Kate Nash has the type of energy that I live for—not sugar and spice and everything nice, but lemons and sage and feminine rage. Part of me wants to bring her home, brush her hair, and feed her treats, while another part of me is a little afraid of the fury she may evoke.
I wasn’t planning to catch her show at Foufounes because her latest album 9 Sad Symphonies is too melancholic, even for me. October is difficult enough with its grey mornings and dark, damp nights, so venturing downtown in the fall is even more daunting. The album is brilliant, but most of the tracks feature piano and keyboards, so I was not expecting a hard-rocking night. Thankfully, I was wrong.
The gracious staff at Foufs gave me balcony access, which was closed off for the night. I hung out alone and watched as fans slowly made their way to the front of the stage while various musicians entered and exited through the side door to the green room. I actually saw Kate Nash come out in track pants and a baseball cap to watch the supporting artist. I wasn’t sure if it was her, and I didn’t want to invade her privacy, so I just smiled and nodded from a distance. I did blow her a kiss, though, at the very end of her set, and she saw me. I know she did because I took a photo where she’s looking directly at me and grinning sweetly. Yes, I fan-girled, and I’m not ashamed.
Montreal’s multi-instrumentalist Eve Parker Finley opened the show with a short and sweet set. Engaging the crowd with humorous anecdotes, she played keyboard and violin beautifully, closing with my favourite, Fall Into Me. Around nine, the venue went really dark, and Pure Imagination (from the Willy Wonka soundtrack) eerily crept through the speakers as Kate’s bandmates cheerily walked onto the stage. All dressed in white, they poured tea, chatted, and adjusted their instruments. Everyone cheered, and then, a vision in a marvellous magenta frock emerged. Skipping in her silver dance shoes, twirling and curtsying, the lovely Miss Nash smiled mischievously, making it quite clear that she would be taking over.
Starting with Millions of Heartbeats (the first track from her latest album), she immediately won our hearts. Her ability to articulate painful and complex truths with such skill and emotion is a remarkable gift and a pleasure to witness.

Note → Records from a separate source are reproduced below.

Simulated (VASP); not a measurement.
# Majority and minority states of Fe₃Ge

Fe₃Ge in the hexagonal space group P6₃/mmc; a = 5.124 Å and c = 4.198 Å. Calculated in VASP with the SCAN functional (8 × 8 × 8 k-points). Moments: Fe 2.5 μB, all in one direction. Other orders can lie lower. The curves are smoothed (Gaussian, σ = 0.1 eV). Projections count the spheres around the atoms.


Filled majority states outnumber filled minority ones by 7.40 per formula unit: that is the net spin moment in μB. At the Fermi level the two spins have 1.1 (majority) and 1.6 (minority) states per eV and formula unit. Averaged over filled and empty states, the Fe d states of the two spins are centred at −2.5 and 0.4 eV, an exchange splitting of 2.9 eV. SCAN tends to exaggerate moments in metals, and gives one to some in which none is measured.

Watching Kate manically race around the stage in a blur of rosy tulle and jump up and down with such force during Life in Pink was one of my highlights. If Courtney Love and Florence Welch could have a love child, it would be Kate.
Space Odyssey got off to a rocky start as Kate struggled to play the intro on acoustic guitar. She kept getting confused and asked her bandmate for help (her guitarist was phenomenal, as were the drummer and bassist). She pulled out her earphones and then went for it, and it was brilliant. I loved how she kept starting over and over, not giving up, and laughing at herself. She has such a wonderfully wide range—from soft and folksy to riot grrrl.
Dickhead was another highlight. Did I mention her guitarist was phenomenal? Halfway through the song, Kate began talking to the crowd, asking people who they would like to dedicate the song to, and encouraged us to scream at the top of our lungs to cleanse ourselves. So, we did.
She also got us all to sing along to My Little Alien, which she confessed was written about her dog. How could we not?
Saving the best for last, she performed a highly charged Foundations, pointing her mic into the crowd so the audience could finish those famous lines: “You said I must eat so many lemons, ’cause I am so bitter…”
There aren’t many artists right now who can write fresh, witty songs and deliver them with such delicious anger while being completely endearing.
Closing with the heartwarming Birds, Kate’s vocals expressed a sweet vulnerability that made me love her even more. (Every so often, I would look over at her sound tech and exclaim, “Isn’t she lovely?” She would nod and smile.) We all sang along, and no one wanted the night to end. So when the lights came on and The Time of My Life played on the sound system, everyone began dancing—including Kate. She actually stayed on stage and danced. It was the most unexpected moment of the whole evening. She exuded pure joy and transmitted her wild, feminine love energy to everyone.
As I stepped out onto St. Catherine Street, feeling a little disoriented in the dark, I noticed the full orange moon and felt assured. Although I had decided to attend only a few hours before the event, I was meant to be there, and I felt deeply grateful. The Hunter Moon guided me home as we enter the darkest part of the year.